Sunday, December 30, 2007

CentOS 5 + GFS

In our company, we recently decided that we needed to consolidate all our servers and add capacity. In the past we had 3 distinct "clusters" that all satisfied different needs. It was a bit of a mess with machines running Fedora Core 5, 6, and 7 with numerous points of failure amongst the machines. We were throwing all the resources of our company behind one major project and neeeded all our server horsepower to work together harmoniously and be easy to administer with lots of space to grow.

We quickly chose the CentOS distribution as our weapon of choice because you can't beat the price (it's free), it is built on very solid code (RedHat Enterprise Linux), and had a long support lifetime. If I am not mistaken CentOS 5 will be supported for something like 8 years.

Our next decision was to invest in a SAN of some kind so we can speed up data access while adding redundancy with room to grow. We eventually purchased the SR1521 device from Coraid (http://www.coraid.com), and let me tell you, we will buy more devices from them again and again. This machine is unbelievable and uses the ATA over Ethernet protocol to move data quickly over a gigabit network. I will make another post about this device in the near future.

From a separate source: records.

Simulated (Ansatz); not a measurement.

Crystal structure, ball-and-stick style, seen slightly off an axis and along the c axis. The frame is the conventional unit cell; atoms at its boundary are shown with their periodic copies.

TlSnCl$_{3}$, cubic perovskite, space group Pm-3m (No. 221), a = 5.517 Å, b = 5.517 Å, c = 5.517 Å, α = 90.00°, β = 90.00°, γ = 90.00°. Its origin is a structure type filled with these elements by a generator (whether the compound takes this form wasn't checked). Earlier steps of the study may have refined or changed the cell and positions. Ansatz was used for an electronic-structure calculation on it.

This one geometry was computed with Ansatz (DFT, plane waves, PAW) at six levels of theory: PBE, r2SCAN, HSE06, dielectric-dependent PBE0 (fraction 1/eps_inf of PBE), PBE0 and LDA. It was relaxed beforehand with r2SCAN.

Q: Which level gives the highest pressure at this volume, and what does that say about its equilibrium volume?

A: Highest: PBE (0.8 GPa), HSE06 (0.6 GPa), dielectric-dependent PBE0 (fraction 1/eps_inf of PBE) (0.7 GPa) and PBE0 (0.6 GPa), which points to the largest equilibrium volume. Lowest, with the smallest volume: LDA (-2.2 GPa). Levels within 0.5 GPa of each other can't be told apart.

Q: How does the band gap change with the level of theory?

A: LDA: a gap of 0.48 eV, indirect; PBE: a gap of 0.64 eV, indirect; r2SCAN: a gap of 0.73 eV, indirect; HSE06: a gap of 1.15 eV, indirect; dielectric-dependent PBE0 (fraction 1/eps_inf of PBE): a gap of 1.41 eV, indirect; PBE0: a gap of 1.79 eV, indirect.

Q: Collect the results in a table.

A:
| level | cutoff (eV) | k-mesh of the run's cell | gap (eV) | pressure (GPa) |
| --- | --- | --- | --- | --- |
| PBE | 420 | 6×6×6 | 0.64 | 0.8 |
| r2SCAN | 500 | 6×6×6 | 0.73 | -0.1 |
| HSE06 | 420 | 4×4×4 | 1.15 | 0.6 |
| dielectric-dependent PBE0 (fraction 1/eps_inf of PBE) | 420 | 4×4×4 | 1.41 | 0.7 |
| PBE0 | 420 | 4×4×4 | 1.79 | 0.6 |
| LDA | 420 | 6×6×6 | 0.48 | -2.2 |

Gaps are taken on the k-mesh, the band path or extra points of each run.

All in all we had 12 servers and a new storage network to use, so we immediately began researching clustering file systems. Being that CentOS is a RedHat derivative we ultimately decided to use GFS as it is natively supported (that doesn't mean that it's easy to setup) and is used in some very large clusters worldwide (which tells us it is production ready). We use GFS to share things like web server directories, various configuration directories and so on. This makes it incredibly easy for us to add a new server into the fold and have it up and running quickly.

I noticed that there isn't a ton of info on this subject on the net and the RedHat documentation was a little confusing so I will share about how we got it working for us.

First things first, when you are installing CentOS 5 be sure to install the Cluster FS option. You can include whatever else you would like, but this package is absolutely necessary. After install I immediately do the following:

yum install ntp
chkconfig ntpd on
service ntpd start


It is vital that the machines in your cluster are in sync as far as time is concerned. If they are out of sync it can cause problems later when more than one machine is accessing the same file at the same time.

The next thing I do is add my GFS mount point folder to the /etc/updatedb.conf file. Basically, this file has a line of all folders to NOT include when updatedb runs. Updatedb is a very nice indexing service that allows you to use the "locate" command to search for files and directories on your machine. A very handy tool, but when you have 11 machines banging on every byte of a multi-terabyte SAN at the exact same time it causes massive problems, and in fact our cluster was crashing EVERY morning between the hours of 4 and 7 am. You can take a look at my frustration here:
http://www.centos.org/modules/newbb/viewtopic.php?topic_id=11432&forum=41

The mount point that we use is /san so I simply added this to the /etc/updatedb.conf file like so:
PRUNEPATHS = "/afs /media /net /sfs /tmp /udev /var/spool/cups /var/spool/squid /var/tmp /san"

When you are starting your cluster with your first machines there are a few files to setup. The first is /etc/lvm/lvm.conf You don't need to use lvm for a GFS filesystem, but we do.
The only thing I do to this file is change the scan directory. Since I am using AoE with the Coraid device I simply changed my scan line to look like this:

scan = [ "/dev/etherd" ]


In our cluster the only logical volume we are using is on the Coraid device and so I didn't feel like scanning all of /dev every time, but you could seemingly keep this file at the defaults or change it like I did to be more specific, and hopefully make boot time a little quicker.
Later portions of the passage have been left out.